That summer, I started working for Brake Align. They had a robotic gage that tested parts at the end of a manufacturing line, and needed software written in LabView to control it. After several months writing the software, I cut the time to test each part by seven seconds, graphed an animated 3D profile of the disk and provided several tools for tracking the quality of production over time. As a senior design project, my team added a linear actuator to speed up the gage even more, and did considerable non-contact sensor research and testing. Learned a lot there.
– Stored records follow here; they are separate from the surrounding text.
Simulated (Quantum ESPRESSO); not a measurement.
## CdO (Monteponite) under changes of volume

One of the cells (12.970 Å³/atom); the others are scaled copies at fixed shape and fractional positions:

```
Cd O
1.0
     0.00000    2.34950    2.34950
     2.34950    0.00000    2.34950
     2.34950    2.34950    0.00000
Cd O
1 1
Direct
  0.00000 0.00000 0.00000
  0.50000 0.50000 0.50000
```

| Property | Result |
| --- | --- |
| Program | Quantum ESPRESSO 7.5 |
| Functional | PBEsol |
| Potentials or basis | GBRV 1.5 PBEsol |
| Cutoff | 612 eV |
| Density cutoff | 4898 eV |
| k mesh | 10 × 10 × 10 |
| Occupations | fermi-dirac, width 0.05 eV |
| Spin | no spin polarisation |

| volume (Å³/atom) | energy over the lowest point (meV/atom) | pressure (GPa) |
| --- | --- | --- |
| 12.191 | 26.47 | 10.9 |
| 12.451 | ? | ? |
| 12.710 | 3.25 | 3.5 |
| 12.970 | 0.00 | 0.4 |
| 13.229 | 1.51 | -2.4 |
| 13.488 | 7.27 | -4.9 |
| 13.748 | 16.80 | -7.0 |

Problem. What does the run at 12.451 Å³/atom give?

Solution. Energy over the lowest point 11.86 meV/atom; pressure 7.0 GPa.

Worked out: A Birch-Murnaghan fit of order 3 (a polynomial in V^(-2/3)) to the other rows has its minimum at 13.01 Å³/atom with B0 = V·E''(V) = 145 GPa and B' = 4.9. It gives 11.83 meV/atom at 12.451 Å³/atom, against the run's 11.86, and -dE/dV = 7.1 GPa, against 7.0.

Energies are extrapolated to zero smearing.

The 'controls' field is awesome.

At the end of that summer, a new professor came to VCU and hired me to work in his lab. After spending the rest of the summer building tables and setting up computers, we built an experimental setup to characterize the no-load hysteresis of a LIPCA piezoelectric device under voltage and charge-feedback control. I learned about controls, circuit-building, filtering, mathematical modeling and lots of Matlab. I was first author on the paper “Hysteresis Characterization Using Charge Feedback Control for Lipca Actuators” and presented it at the SPIE Smart Materials Conference in San Diego.

I graduated in May 2006 with Bachelor of Science degrees in Mechanical Engineering and Physics with a minor in mathematics. Today, I am working toward a Masters in Mechanical Engineering at Columbia University in New York.

New York City is awesome.

When I graduate I plan on getting a job, but I haven’t pinned down where. Does anyone really know where they would be happiest?